A weighted average lets some numbers count more than others. It's the right tool whenever your items differ in importance, frequency, or size — course assignments, portfolio holdings, survey responses, or prices across different quantities. This guide covers how it differs from a simple average, when weights are percentages versus counts, and the two most common uses: grades and portfolios.
Weighted vs. simple average
A simple average adds the values and divides by how many there are, treating every value equally. A weighted average multiplies each value by a weight first, then divides by the sum of the weights. When the weights are all equal, the two are identical — the weighted average is just a generalization of the simple average.
The gap between them tells you how lopsided your weighting is. If three exams are worth 20%, 30%, and 50%, scoring highest on the heaviest exam pulls the weighted average above the simple one. The calculator shows both side by side so the effect of weighting is never hidden.
When weights are percentages vs. counts
Weights come in two flavors. Percentages describe a share of a whole — a syllabus that says homework is 20% of the grade, or a portfolio that's 60% stocks. These should sum to 100, and percentage mode flags when they don't. Counts describe how many — 40 students in a class, 3 shares of a stock, 100 reviews at a given star level. Counts rarely sum to 100, and that's fine.
Crucially, only the ratio between weights matters. Weights of 20, 30, 50 give the exact same answer as 2, 3, 5 or 0.2, 0.3, 0.5. That's why you can mix raw counts freely without converting them to percentages first — though the Percent vs Raw tab will show you the normalized equivalents if you want them.
Grade weighting and the what-if
For grades, use each assignment's percentage of the final grade as the weight and your earned score as the value. The course grade is the weighted average, and the calculator maps it to a letter using a standard plus/minus scale (90–92 is an A−, 93–96 an A, and so on).
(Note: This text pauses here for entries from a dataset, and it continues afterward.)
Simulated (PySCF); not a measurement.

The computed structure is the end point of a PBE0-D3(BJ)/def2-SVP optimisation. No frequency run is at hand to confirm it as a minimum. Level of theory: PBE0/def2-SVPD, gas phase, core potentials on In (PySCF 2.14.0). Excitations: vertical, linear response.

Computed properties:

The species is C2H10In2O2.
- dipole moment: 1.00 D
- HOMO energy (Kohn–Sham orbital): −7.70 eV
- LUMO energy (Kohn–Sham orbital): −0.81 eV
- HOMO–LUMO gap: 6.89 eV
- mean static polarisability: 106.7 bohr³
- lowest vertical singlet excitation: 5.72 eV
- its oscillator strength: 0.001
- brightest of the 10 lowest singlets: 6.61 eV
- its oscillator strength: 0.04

If your graded weights total under 100% — say you've finished 60% of the course — Grade Mode also solves the reverse problem: what average do you need on the remaining 40% to finish at a target grade? If the answer comes back above 100, the target is mathematically out of reach given what's already locked in.
Portfolio and survey weighting
The same formula powers a blended portfolio return: weight each holding's return by its share of the portfolio. A 60/30/10 split of 11.2%, 3.5%, and 1.0% returns blends to 7.87% — far from the naive 5.23% simple average, because stocks dominate. For surveys and ratings, weight each rating by the number of respondents who chose it to get the true mean rather than an average-of-buckets. Avoiding that "average of averages" trap is the single most common reason to reach for a weighted mean.